While it hasn’t been officially announced by Nintendo, we’ve been hearing plenty of rumors that suggest the company will release a third variant of the Switch this year. However, unlike the Switch Lite – which was very much focused on expanding the market at the lower end of the spectrum thanks to its more affordable price – the mooted “Switch Pro” will improve on the base console in new and meaningful ways, offering a more premium experience.
We’re sure Switch owners have plenty of hopes and dreams for an upgraded Switch, but what about the people who will create software for this enhanced system? What new features would they like to see which would make their jobs easier, or allow them to take their titles to the next level?
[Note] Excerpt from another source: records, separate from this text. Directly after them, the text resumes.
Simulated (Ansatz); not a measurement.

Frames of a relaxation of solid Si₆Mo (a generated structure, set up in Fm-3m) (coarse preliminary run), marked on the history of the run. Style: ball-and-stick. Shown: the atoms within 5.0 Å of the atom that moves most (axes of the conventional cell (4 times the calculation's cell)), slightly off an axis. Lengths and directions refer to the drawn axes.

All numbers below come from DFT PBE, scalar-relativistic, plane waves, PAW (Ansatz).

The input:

We spoke to a bunch of Nintendo Switch developers to ask them exactly what they’d like to see in the rumored Switch Pro.
More powerful hardware
When it comes to the most requested feature from a development standpoint, “more power” is perhaps the most obvious option.
“I’d love to see a model that has a 1080p screen and the necessary processing power to run Switch docked performance in portable mode,” says Thomas Kern of FDG Entertainment, the company responsible for bringing the likes of Oceanhorn and Monster Boy to Nintendo’s console.
“It would also be good to see improved hardware to boost framerate just enough to keep existing Switch titles, such as Witcher 3, running at 30fps – or even 60fps – without frame drops. I think technically that’s feasible.”
Joel Kinnunen, vice president of Trine studio Frozenbyte, has similar hopes. “Devs always want ‘bigger, faster, better’, so a beefier CPU and GPU would be nice.”
Andres Bordeu, founder and game designer at Rock of Ages studio ACE Team, would also see increased power as the biggest benefit of a new Switch console.
“We probably differ from many independent developers since our projects, while still indie in nature, also aim to deliver incredible visuals powered by the latest tech and we invest a lot of time in research and development. In the indie community, we consider ourselves power users of Unreal Engine 4, which is used to build many Switch games, so a more capable GPU is something that definitely enables studios like ours to bring their creations to Nintendo’s platform.”
Philip Barclay of The Messenger developer Sabotage concurs. “As developers and huge fans of the Nintendo Switch console, one of the things that would be great for a ‘Pro’ version would be to support additional hardware rendering techniques for larger resolutions. If the Pro version ups the GPU, we could start to see even more amazing content in Switch games.”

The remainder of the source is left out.